As Big Ten players acclimatized to the rigors of preseason camp earlier this month, the league's commissioner endured a different type of conditioning test.
One that ended 19,340 feet above sea level.
Shortly after the Big Ten kickoff luncheon in Chicago, Delany boarded a plane for Africa. He gathered with nine others in Tanzania and began the trek up Mt. Kilimanjaro, the highest peak in Africa.
They began the climb Aug. 3, and at 6:20 a.m. on Aug. 8, Delany's group reached the summit.
"It was a terrific trip," Delany told ESPN.com. "We had great leadership, a great group. We had pretty decent weather. We only got rained on once, snowed on just a little bit. But all in all, just a cultural experience, a physical experience, a chance to get away and see how other people live. We were fortunate that everyone who started finished."
Scott Jenkins, the executive vice president of the Tournament of Roses, organized the trip, which also included Conference USA commissioner Britton Banowsky and Kevin Ash, the Rose Bowl's chief administrative officer.
The 64-year-old Delany, who played basketball at North Carolina, spent about six months training for the Kilimanjaro climb. He and Banowsky, 52, climbed Pikes Peak in Colorado in May. Delany also did some climbing in Ketchum, Idaho, and in California.
"Everybody needed to get themselves in great physical shape," Delany said. "Those people who had no trekking, the experience of working at altitude, living outdoors for a week is different. The altitude is a great challenge, especially above 12 or 13,000 [feet]."
The group, which called itself Team Rose Bowl, spent several days adjusting to the elevation between 12,000-15,000 feet before climbing to the summit. Ben Jones, a 2003 graduate of Indiana University who has taken on Mt. Everest and other peaks, led the tour and received help from a group of Tanzanian sherpas.

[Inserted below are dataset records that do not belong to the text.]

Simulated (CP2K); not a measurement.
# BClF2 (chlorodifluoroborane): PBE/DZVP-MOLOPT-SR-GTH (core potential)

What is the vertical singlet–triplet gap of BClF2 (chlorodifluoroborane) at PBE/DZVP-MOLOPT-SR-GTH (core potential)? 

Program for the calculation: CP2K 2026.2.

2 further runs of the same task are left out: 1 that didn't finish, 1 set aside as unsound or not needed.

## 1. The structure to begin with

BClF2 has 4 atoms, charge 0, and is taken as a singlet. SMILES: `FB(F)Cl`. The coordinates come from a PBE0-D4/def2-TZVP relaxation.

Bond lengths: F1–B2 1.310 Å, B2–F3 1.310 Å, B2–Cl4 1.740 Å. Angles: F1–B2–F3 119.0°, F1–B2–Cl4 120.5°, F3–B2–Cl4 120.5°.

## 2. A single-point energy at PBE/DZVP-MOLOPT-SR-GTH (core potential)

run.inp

While a few members of the group fell ill with stomach sickness and dizziness, they all ended up reaching the summit.
"Everybody was pretty determined to make it, and everybody did make it," Delany said. "There were a lot of people supporting us, who were committed in helping us get to the top of the mountain.
"It was difficult, challenging, but it was a lot of fun, too. It was worthwhile."